“How a Bill(ionaire) Becomes a Law(maker)

Your Thoughts?

About Daniel Fincke

Dr. Daniel Fincke  has his PhD in philosophy from Fordham University and spent 11 years teaching in college classrooms. He wrote his dissertation on Ethics and the philosophy of Friedrich Nietzsche. On Camels With Hammers, the careful philosophy blog he writes for a popular audience, Dan argues for atheism and develops a humanistic ethical theory he calls “Empowerment Ethics”. Dan also teaches affordable, non-matriculated, video-conferencing philosophy classes on ethics, Nietzsche, historical philosophy, and philosophy for atheists that anyone around the world can sign up for. (You can learn more about Dan’s online classes here.) Dan is an APPA  (American Philosophical Practitioners Association) certified philosophical counselor who offers philosophical advice services to help people work through the philosophical aspects of their practical problems or to work out their views on philosophical issues. (You can read examples of Dan’s advice here.) Through his blogging, his online teaching, and his philosophical advice services each, Dan specializes in helping people who have recently left a religious tradition work out their constructive answers to questions of ethics, metaphysics, the meaning of life, etc. as part of their process of radical worldview change.

  • smhll

    I support the political objective of overturning the Citizen’s United ruling, however, I noticed the use of visual slurs in the viedo such as sillouhettes of Darth Vader, Mr. Burns and the Mad magazine spy. I guess cartoons don’t always make appeals to rationality.

  • http://teethofthebuzzsaw.blogspot.com Buzz Saw

    I’m just never convinced by these arguments (around 2:35) that the founders of the USA wouldn’t “sit on the sidelines and watch.” I don’t think they had much confidence in the “common folk” and left a lot of voting up to the elites. For example, Senators were not, if I recall correctly, elected by popular vote for many years…maybe not even until post-Civil War? We still have the electoral college.
    Otherwise, yeah, if voters were more informed and more involved, then the rich would not have so much influence. That seems to be A LOT to ask for, though.

  • John Moriarty

    The big flaw in democracy is the short and wrong time perspective of the voter and voted-for. Money’s perspective is longer, but still way too short. If we want to minimize human suffering, ameliorate environmental degradation, and all the really good stuff that contributes to sustainability and hence least harm to the greatest possible number, and hence a good chance to flourish, we need perspectives covering a few hundreds of years. And that’s actually more important than atheism, humanism, philosophy.

  • kraut

    “we need perspectives covering a few hundreds of years. And that’s actually more important than atheism, humanism, philosophy.”
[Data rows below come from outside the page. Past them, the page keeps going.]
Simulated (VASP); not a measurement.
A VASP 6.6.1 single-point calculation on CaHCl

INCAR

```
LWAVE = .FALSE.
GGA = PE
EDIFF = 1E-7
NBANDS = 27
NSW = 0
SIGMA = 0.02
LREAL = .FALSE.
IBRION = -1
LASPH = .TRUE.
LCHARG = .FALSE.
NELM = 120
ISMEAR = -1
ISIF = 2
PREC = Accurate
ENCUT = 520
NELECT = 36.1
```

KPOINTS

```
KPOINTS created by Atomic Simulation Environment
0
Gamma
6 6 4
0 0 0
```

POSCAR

    and how do you approach that without humanism, philosophy and atheism?

  • John Morales

    Closing words:

    If you want your democracy back, join us; if you don’t, don’t worry — we’ll get it back for you.

    This is equivalent to saying “whether you join us or not makes no difference”.

    (That’s supposed to motivate people?)

  • jenny6833a

    The video seemed overblown to me. We do have a lot of good lawmakers, and many of them get re-elected without raising huge amounts of money.

    • Josh R.

      Jenny, you are definitely right. There are plenty of politicians that don’t need to raise huge amounts of money. All politicians do need to raise some money, however, because most politicians aren’t Ross Perot, or Mitt Romney.

      This American Life had an episode back in March detailing some of the aspects of the 24/7 fundraising culture that dominates the political climate in America today.

      http://www.thisamericanlife.org/radio-archives/episode/461/take-the-money-and-run-for-office

      It’s a pretty good listen, though it is quite a bit longer than UnPAC’s video. If nothing else take a listen to Act One: The Hamster Wheel. It’s got descriptions of a few politicians non-stop fundraising and, while this may not be the case everywhere, the way it is reported does make it seem pretty endemic.

  • John Moriarty

    Decent people do good deeds for reasons we might not feel comfortable with, say a fireman rescues someone from a burning building , then thanks God for his grace and strength. You don’t have to have the best motives to do what is best.

    • John Morales

      Decent people do good deeds for reasons we might not feel comfortable with, say a fireman rescues someone from a burning building , then thanks God for his grace and strength.

      Religious people thank their god for lots of things all the time, sometimes even for bad things; you haven’t stated the supposed reason for the firefighter rescuing someone (I’d have thought because it’s their job!), so I don’t see how your example is supposed to illustrate your contention unless you think the only reason they did their job is so that they can thank their particular deity afterwards.

      You don’t have to have the best motives to do what is best.

      Leaving aside that when there is no linkage between outcome and intent there is no merit due and that “reasons we might not feel comfortable with” is not the same as “not the best motives”, in most cases bad motives will lead to bad outcomes when it comes to interpersonal relations; therefore, at best this is unmeritorious instead of straight out immoral and certainly not something to ignore about people.